Session 10, Part 2

By Shamus Posted Sunday Dec 10, 2006

Filed under: D&D Campaign 23 comments

Eomer talks to the captain in charge of this mining camp. Eomer bluffs his way though this, making the captain think that the players were sent from Fol Thron to deal with the rioting and work stoppage. This is made easier by the fact that they do have papers proclaiming them to be in service on the Queen, and the fact that the captain would really rather let someone else handle this. They get a lot of license for how they want to handle the problem.

The players have already decided they want the slaves free. Now they need to figure out how to pull it off.
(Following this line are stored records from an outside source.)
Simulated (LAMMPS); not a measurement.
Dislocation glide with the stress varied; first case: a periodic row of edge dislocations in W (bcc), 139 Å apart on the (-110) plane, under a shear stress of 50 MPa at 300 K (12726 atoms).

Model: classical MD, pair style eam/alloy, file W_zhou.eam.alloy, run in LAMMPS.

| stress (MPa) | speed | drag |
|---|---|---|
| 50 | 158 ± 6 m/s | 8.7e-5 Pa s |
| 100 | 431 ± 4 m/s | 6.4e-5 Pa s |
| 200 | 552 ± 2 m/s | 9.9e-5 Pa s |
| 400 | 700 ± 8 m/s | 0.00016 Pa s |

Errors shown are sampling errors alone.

There isn’t much in the way of fences. The prisoners are kept in place by keeping them on the edge of starvation. If they escaped, where would they go? It would be a long, hard trip north with no food and no supplies if they just ran off. They would need to stay hidden, and find some way to cross the river without using the bridge. So, their hungry bellies keep them from running off. Also, there is the very real threat of reprisals against their fellow slaves. If someone runs off, everyone else gets punished. These two facts keep the slaves in the camp.

Enoch and Thordek head up the hill to the mines themselves. They journey inward. There are mine carts and some crude tracks at the entrance. Inside, the tunnel heads downward for a while before leveling off into several branching paths. Enoch is able to detect the evil auras of gravewalkers nearby. They head back outside and explain their findings to the others.

Sigh.

I had a nice big dungeon all ready for them. It was a maze of mine tunnels sprinkled with a bit of raw loot (gold and gems) and a few grave walkers. Sadly, they didn’t bite. It happens.

They come up with a plan.

Eomer gathers up a group of twelve slaves, which they learn is the size of a normal shift of workers. They lead these slaves up the mountain to the mine entrance. The guards stay at the camp. They trust Eomer to handle the slaves without allowing any of them to escape.

At the entrance, the slaves flat-out refuse to go inside. Eomer explains that they don’t have to. The party then hands over all of their food. The slaves take a few pickaxes from the tools nearby, which seems better than leaving empty-handed. The slaves have no knowledge of how the war went or where they might seek refuge. Skeeve shows them a map of where they are, and where the Alidian guards have their choke points on the road. They suggest to the slaves that Joland Village is a good place to go. Since their young men are gone, the slaves would be most welcome. The Alidians didn’t bother to leave forces in the little village, so it will be a safe place for them to hide out.

The slaves thank them and head down the northern slopes as fast as they dare.

Having freed the slaves, all the party has to do now is conceal their crime. They take the remaining tools, drop them into the mining carts, and roll them down into the mines. Then they wait for twelve hours, and head back down to the mining camp.

Eomer explains to the captain that the slaves went in and never came back out. He reports that their cleric has sensed some sort of evil creatures inside. The guards can only conclude that the creatures killed all the slaves.

They could continue to run the camp with a high casualty count, but running it with a casualty rate of 100% is pointless. The captain is pretty scared now, since he is forced to report to his masters that he can’t get anything out of the mines at this point.

Nice solution. They freed twelve slaves, and the rest won’t have to work the mines until Fol Thron sends a detatchment of soldiers to clean out the mines. The players didn’t even have to kill anyone. Bonus XP for everyone. I think they got more than they would have if they had gone in and hacked their way through the grave walkers. The name of the game is being clever and thinking in-character, and that is just what they did here.
Continued in Part 3…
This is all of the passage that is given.